Loess from scratch in Python + Animation

Introduction

Loess is a class of regression models that allows us to estimate the regression function \(f(X)\) by fitting a simple (and different) model to each point in the domain \(X\). This is done by paying attention to the points closest to a particular target point \(x_0 \in X\).

In the classic simple linear regression we have the following model:

\[ y_i = f(x_i) + \epsilon_i\]

where \(f(x_i)\) is:

\[f(x_i) = \beta_0 + \beta_1 \cdot x_i\] and in the case of loess with approximate \(f(x_i)\) by a polynomial weigthed by a function \(w_i\) that assigns higher weights to points \(x_i\) that are closer to \(x_0\):

\[f(x_i) = w_i(x_0) \cdot [\beta_0 + \beta_1 \cdot x_i + \beta_2 \cdot x_i^2 + \dots]\]

Procedure:

Let \(x_i\) denote a set of \(n\) values for a particular variable and let \(y_i\) represent the corresponding response variable.
Find the \(k\) closest points to the target point \(x_0\). Let’s denote this set \(D_0\)
- For implementation, keep track of these points and their distances \(d_{i0}\)
Find the furthest distance among those \(k\) points. Let’s denote this quantity as \(\delta(x_0)\)
Calculate the weight function \(w_i\) for each \(x_i \in D_0\) using the tricube weight function:

\[w_i(x_0) = W(\frac{d_{i0}}{\delta(x_0)})\]

where \(W(\cdot)\):

\[\begin{equation} W(u) = \begin{cases} (1 - u^3)^3, & 0 \leq u < 1 \\ 0, & \text{otherwise} \end{cases} \end{equation}\]

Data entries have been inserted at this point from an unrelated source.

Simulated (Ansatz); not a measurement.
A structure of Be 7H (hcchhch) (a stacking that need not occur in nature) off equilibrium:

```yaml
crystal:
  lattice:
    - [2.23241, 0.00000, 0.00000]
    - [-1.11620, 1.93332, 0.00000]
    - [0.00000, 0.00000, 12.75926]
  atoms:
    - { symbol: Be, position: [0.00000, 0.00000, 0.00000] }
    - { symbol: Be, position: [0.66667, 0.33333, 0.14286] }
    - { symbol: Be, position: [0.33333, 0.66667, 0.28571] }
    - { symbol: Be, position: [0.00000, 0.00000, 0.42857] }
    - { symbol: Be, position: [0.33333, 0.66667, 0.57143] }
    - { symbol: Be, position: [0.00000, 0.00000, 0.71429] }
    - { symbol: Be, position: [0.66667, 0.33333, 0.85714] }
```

Calculate the prediction \(\hat f(x_0)\) by solving weigthed least squares. The normal equation can be expressed as followed:

\[\begin{align} WX\hat \beta &= Wy \\ X'WX\hat \beta &= X'Wy \\ \hat \beta &= (X'WX)^{-1}X'Wy \end{align}\]

You need to use only the \(k\) closest points for each target point \(x_0\)
- In the case of a polynomial of degree 1:
  - W is a 2x2 diagonal matrix
  - X is a kx2 matrix (column 1 it is a column of 1’s for the intercept)
  - y is a kx1 vector
- In the case of a polynomial of degree 2:
  - W is a 3x3 diagonal matrix
  - X is a kx3 matrix
  - y is a kx1 vector
With the estimates of \(\hat \beta\) you can calculate \(\hat f(x_0)\)

Implementation

In the implementation, I included an option to not use all the \(x_i\) points as \(x_0\) because when there are many samples, the fit takes long time.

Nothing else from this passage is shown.